It is 10am on Friday morning and I am sitting in a comfortable chair on the verandah of a lovely heritage home in the old downtown. A little dog I met for the first time moments before is sprawled out at my feet, nestled into my red shoes, as if we are old friends.

I find myself chatting amicably to two people. Tracee and her close friend and campaign manager, Julie Cochrane, who is President of a group of local artists.  


They act like a tag-team. Tracee taking some questions and Julie others. They seem to be in it together, in a sisterly kind of way.

Tracee is at pains to explain she is Newmarket through and through. She grew up here. Built a successful business in Town and knows a lot of people. She comes across as an open and engaging “people person”.

For years, I have been looking at local politics from the outside, trying to understand the power plays and relationships in municipal politics. But until she threw her hat into the ring I had never heard of Tracee Chambers. Now she is running for office, I want to know if she was, for example, aware of the two Clock Tower petitions, for and against? And why she chose not to sign one or the other? The Clock Tower has been a big issue for years.

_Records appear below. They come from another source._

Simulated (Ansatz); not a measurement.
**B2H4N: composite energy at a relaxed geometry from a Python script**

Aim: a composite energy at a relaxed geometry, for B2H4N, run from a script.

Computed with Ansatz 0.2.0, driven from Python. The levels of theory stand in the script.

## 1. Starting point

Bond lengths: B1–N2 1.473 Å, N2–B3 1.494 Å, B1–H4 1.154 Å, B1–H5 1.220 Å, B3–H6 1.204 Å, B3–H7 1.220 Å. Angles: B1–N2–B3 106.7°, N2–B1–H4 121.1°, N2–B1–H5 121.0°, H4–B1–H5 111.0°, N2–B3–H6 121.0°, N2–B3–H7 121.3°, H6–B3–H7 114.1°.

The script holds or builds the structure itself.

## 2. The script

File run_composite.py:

She winces slightly, acknowledging she is coming from a standing start but she says she is getting up to speed on all the issues. She has just posted on her website her "five areas of focus". She has Ian Proundfoot (ex ERA newspaper) on her team and is supported by many others. She has been briefed by the Town’s CAO, Bob Shelton.

Clock Tower

On the Clock Tower, seven storeys is too high. She has been out canvassing views on Main Street. If the current height cap is breached then some other business owners would want to follow suit. And before you know it, the old downtown would have changed forever. The very thing that now draws people to the old downtown (the heritage and human scale) would be gone.

I am now talking about Bob Forrest and the OMB and how the Clock Tower project can only proceed if Bob gets Town owned land for his underground car park. Yes, says Tracee. Bob Shelton told her the Town doesn’t need to sell the land to the developer, it can be made available using some other arrangement/agreement.

We now move on to the other big planning issue downtown, the King George School development. (The application has now gone into the Town’s Planning Department.) Julie tells me the plans will shortly be on public display in the old School and people can makes up their minds about it then. The school will be an integral part of the development. She senses that people are comfortable with what is likely to emerge – townhouses and the heritage school converted to condos.

Crowded field

Now I tip-toe into asking about the election campaign itself. With a crowded field of 8 hopefuls it is quite possible that the successful candidate could win with 30% or even 20% of the total vote. She nods in agreement.

I learn that Bob Kwapis was seen as the candidate favoured by the powers-that-be but now, with so many candidates in the race, they are just waiting to see how the cards fall.

She tells me that by nature and instinct she searches for compromises that bring people together. As a councillor, she has only one vote and to get anything done she would need the support of others.

More women needed on Council

Julie chips in. Newmarket needs more women on Council. They bring a different perspective. She laughs, three is good but four would be better!

I mention election signs that will be going up around the Ward from 17 September. Are we going to see a blaze of Tracee Chambers signs? Julie tells me with sweet innocence how many election signs they’ve had printed. I decide to keep this information to myself though I shall be counting how many go up.

As I get up to leave, I am given butter tarts (from the Maid’s Kitchen) to take home with me. Julie goes in to the house and emerges with a beautiful oil painting of William Lyon Mackenzie, painted by her husband. I mention that I recently visited the great man’s house in Toronto which is still standing while those on either side have long been demolished. There is a moral there.

Now I am walking away from the house I hear Tracee call after me:

“Don’t forget my campaign launch tomorrow!”

“Wear your funky shoes!”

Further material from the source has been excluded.